Tent Pegging

Tent Pegging is a cavalry sport of ancient origin, and is one of only ten equestrian disciplines officially recognised by the International Equestrian Federation (FEI).

Used narrowly, the term refers to a specific mounted game with ground targets. More broadly, it refers to the entire class of mounted cavalry games involving edged weapons on horseback, for which the term “equestrian skill-at-arms” is also used.

The specific game of tent pegging has a mounted horseman riding at a gallop and using a sword or a lance to pierce, pick up, and carry away a small ground target (a symbolic tent peg) or a series of small ground targets.

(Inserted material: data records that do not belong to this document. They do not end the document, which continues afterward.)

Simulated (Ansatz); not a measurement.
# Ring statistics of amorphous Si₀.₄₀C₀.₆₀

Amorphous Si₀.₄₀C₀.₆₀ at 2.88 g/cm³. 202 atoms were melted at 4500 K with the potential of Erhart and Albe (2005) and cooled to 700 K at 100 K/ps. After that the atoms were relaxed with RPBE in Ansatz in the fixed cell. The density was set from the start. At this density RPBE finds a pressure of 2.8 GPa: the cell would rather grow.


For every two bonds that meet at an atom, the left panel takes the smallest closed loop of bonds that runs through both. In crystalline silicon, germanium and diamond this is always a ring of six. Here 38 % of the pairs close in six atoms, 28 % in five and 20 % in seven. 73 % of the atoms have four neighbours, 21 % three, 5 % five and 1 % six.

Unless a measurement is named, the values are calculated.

The broader class of tent pegging games also includes ring jousting (in which a galloping rider tries to pass the point of his weapon through a suspended ring); lemon sticking (in which the rider tries to stab or slice a lemon suspended from a cord or sitting on a platform); quintain tilting (in which the rider charges a mannequin mounted on a swiveling or rocking pedestal); and Parthian (mounted) archery.

A given tent pegging competition’s rules specify the size and composition of the target; the number of consecutive targets placed on a course; the dimensions and weight of the sword, lance, or bow; the minimum time in which a course must be covered and the extent to which a target must be struck, cut, or carried.